Lying Liar Kevin Hassett Lies Again...
I have here a transcript from a week or so ago of Kevin Hassett on Fox Business telling transparent lies. Seriously: why does he bother? What does he gain? Is it really the case that AEI will have him back after things like this? WILL banks like JPM Chase will pay him to speak to conferences?
If so, they have really really really really bad judgment:
7:38:49 BARTIROMO: The Atlanta Federal Reserve on Friday issued its GDP forecast for the first quarter, it’s three-tenths of a percent. What was your reaction to this? I know that this changes a lot, by the way...
7:38:59 HASSETT: Sure it does, yeah...
7:39:00 BARTIROMO: You’ll probably revise it umpteen times, but 0.3%, obviously not great for the first quarter...
7:39:05 HASSETT: Right, well there are two things going on. The first is that we started the quarter out with a 300,000 jobs number, north of 300,000. And most of the time when you do that, you end up with a 3% quarter. And so we’re gonna get jobs again this week, and if we get another really big number, and I think we’ll have a lot of confidence that something as low as three-tenths isn’t gonna happen. But there is this weird pattern in the data all the way back to 2010, that the first quarter tends to be about 1% below the average for the year. So if we think as we do at the White House that we’re gonna have about a 3% year, then right now, if you wanted me to put a number on the table, I’d say it’s probably gonna be about a 2% first quarter.
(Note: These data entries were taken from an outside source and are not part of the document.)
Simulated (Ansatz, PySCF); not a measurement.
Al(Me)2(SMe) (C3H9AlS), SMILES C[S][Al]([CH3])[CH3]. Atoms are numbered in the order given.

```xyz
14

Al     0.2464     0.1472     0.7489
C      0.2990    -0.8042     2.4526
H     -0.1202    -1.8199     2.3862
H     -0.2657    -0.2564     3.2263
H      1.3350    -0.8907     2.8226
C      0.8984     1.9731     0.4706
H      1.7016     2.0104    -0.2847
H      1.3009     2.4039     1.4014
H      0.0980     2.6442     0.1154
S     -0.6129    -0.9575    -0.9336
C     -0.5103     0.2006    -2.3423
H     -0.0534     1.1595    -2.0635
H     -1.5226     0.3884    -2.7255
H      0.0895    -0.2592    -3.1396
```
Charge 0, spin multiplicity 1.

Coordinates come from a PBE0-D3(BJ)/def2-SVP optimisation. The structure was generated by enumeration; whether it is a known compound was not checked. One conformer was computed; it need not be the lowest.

7:39:38 BARTIROMO: Okay, so is that largely because of the shutdown, or what happened in the first quarter...
7:39:41 HASSETT: No, it’s because of the seasonality thing, they don’t seasonally adjust the data correctly in Q1, it’s a weird technical thing. And you know, we could go to the blackboard, I know you’d love it, but your viewers would probably never get me invited back again...
These are lies.
The BEA's seasonal-adjustment process of trying to produce, in the graph at the top, a smooth seasonally-adjusted growth blue line from the jagged raw seasonally-unadjusted red line. There my have been a tendency for the process to generate a first-quarter estimate that undershot what was going to happen the rest of the year. But that was corrected. Only one of the past four years has a substantial undershoot.
And with respect to: "We started the quarter out with a 300,000 jobs number, north of 300,000. And most of the time when you do that, you end up with a 3% quarter. And so we’re gonna get jobs again this week, and if we get another really big number, and I think we’ll have a lot of confidence that something as low as three-tenths isn’t gonna happen..." That is now completely inoperative, no? We were not going to get another really big number—odds are that a really big number is followed by a small one—and we have not: we got +20,000.
We are thus highly, highly unlikely to get a 3% number. I don't think we will see a number as low as 0.3%—I am at 0.7% right now for what will be announced, and 1.0% after all the revisions are done. But we might. But 0.3% is what the numbers that have come in so far that feed into the first quarter growth number say, and about 2/3 of the numbers that feed the estimate have come in.
Moreover, the monthly employment growth numbers have very little to do with the quarterly economic growth numbers. The difference between them—measured productivity growth—fluctuates a lot at monthly and quarterly time scales. Thus you do not want to be in the business of guessing what a GDP growth report will be based on monthly job market reports.
And you really really really do not want to be making any inferences at all from the seasonally-adjusted January employment growth number. why not? Because the seasonally-unadjusted raw numbers are so large and negative. Thus the smoothed seasonally-adjusted January jobs number is a statistical guess about how many of those laid off after Christmas are just businesses stepping down from the Christmas rush and how many represent a trend that will persist throughout the year. The resulting seasonally-adjusted January jobs estimate is a small difference between two much larger numbers, and hence has a lot of error noise in it. Look at the two series in the graph below:
So: More lies. Kevin does not think that any jobs number tells us much about the next GDP report, and he knows as well as I do that a 300,000 January job number tells him next to nothing about the Q1 GDP report.
So why does he do this? Seriously, what's in it for him?
I find myself thinking of those economists who signed the letter in support of Kevin Hassett as CEA Chair: Alan J. Auerbach, Martin N. Baily, Dean Baker, Robert J. Barro, Ben S. Bernanke, Jared Bernstein, Alan S. Blinder, Michael J. Boskin, Arthur C. Brooks, John H. Cochrane, Karen Dynan, Janice Eberly, Douglas W. Elmendorf, Martin S. Feldstein, Jason Furman, William G. Gale, Ted Gayer, Austan D. Goolsbee, Alan Greenspan, Robert E. Hall, Douglas J. Holtz-Eakin, R. Glenn Hubbard, Randall S. Kroszner, Alan B. Krueger, Edward P. Lazear, Lawrence Lindsey, N. Gregory Mankiw, Donald B. Marron, Peter R. Orszag, Adam S. Posen, James Michael Poterba, Christina D. Romer, Harvey S. Rosen, Cecilia Elena Rouse, Jay C. Shambaugh, Robert J. Shapiro, Betsey Stevenson, James H. Stock, Michael R. Strain, Phillip Swagel, John B. Taylor, Laura D. Tyson, Justin Wolfers, and Mark M. Zandi. Really: what were they thinking?